National Impaired Driving Enforcement Day is a nationwide RCMP initiative taking place this Saturday, Dec. 7th, during National Safe Driving Week, which runs from Dec. 1st to 7th.
The RCMP is committed to tackling impaired driving.
If you see someone you know attempting to drive home under the influence, reach out and stop them. Here are some tips to help:
· call a taxi/rideshare service.
· if available and sober, be their designated driver.
· offer your sofa for the night.
· take their keys away if necessary. Return the keys only if it is safe to do so.
· call 911 if they refuse to cooperate. It is safer for everyone to remove the risk.
This winter, unsafe weather conditions, poor visibility and fatigue can make it tougher to get home. Practice these preventative measures to keep your drive safe:
Be an early bird. Give yourself extra time for your commute. You won’t have to speed and can avoid major collisions by taking alternate routes.
Leave some room. Always maintain a safe (five-second) distance between you and the vehicle in front of you.
Be seen. Keep your lights and signals in good working order to be visible to other road users.
“In 2018 and 2019, there were over 3,700 impaired operation incidents cleared by charge from January 1st to October 31st. Unfortunately, impaired driving is still an ongoing issue on our roadways and remains a major contributing factor in fatal and serious injuries in Alberta,” says Supt. Gary Graham, Alberta RCMP Traffic Services.

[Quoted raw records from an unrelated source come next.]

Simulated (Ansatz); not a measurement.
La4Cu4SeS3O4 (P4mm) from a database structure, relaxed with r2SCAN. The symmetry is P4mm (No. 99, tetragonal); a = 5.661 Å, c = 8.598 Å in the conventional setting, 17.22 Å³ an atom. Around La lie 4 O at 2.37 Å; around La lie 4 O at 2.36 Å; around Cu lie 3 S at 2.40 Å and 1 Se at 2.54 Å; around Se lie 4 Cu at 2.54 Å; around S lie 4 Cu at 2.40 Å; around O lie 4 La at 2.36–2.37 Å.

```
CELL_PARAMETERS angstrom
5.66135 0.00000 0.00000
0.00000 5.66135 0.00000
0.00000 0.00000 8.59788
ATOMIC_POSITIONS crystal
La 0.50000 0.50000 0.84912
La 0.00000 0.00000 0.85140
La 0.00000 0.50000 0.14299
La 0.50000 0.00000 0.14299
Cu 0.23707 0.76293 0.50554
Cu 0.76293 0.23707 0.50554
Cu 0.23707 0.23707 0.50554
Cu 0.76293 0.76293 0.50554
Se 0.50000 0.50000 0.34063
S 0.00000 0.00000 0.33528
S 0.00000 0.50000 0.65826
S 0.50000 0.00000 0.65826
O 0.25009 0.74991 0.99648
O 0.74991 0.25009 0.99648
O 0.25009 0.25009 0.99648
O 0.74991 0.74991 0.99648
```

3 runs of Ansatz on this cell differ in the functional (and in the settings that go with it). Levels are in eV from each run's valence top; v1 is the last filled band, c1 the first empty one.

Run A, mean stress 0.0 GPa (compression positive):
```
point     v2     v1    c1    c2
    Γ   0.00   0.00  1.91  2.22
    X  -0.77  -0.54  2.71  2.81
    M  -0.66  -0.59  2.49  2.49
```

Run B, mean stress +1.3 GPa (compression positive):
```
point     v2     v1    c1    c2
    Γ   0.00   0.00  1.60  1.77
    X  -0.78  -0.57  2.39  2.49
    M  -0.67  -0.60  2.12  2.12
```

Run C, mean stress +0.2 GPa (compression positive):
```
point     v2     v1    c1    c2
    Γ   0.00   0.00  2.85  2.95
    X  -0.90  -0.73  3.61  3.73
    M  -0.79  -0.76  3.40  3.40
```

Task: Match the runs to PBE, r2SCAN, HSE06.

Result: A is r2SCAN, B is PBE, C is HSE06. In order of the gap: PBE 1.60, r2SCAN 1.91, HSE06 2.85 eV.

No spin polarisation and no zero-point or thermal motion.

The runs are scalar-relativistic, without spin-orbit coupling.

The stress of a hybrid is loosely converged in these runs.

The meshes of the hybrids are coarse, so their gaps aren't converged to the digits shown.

“We will continue collaborating with road users, community members and traffic safety partners to keep each other safe; do the right thing and don’t drive impaired.”
The Alberta RCMP will continue to work with Alberta Sheriffs and other law enforcement and safety partners to ensure Albertans make the right driving decisions. Follow our traffic safety tips on Facebook @RCMPinAlberta and Twitter @RCMPAlberta.
“You should never drive impaired or get into a car with an impaired driver. There’s no excuse,” says Supt. Rick Gardner, Alberta Sheriffs.
“Wherever you live, the biggest risk is not about getting caught, it is about the possibility that you may hurt someone, or yourself, on the way home.”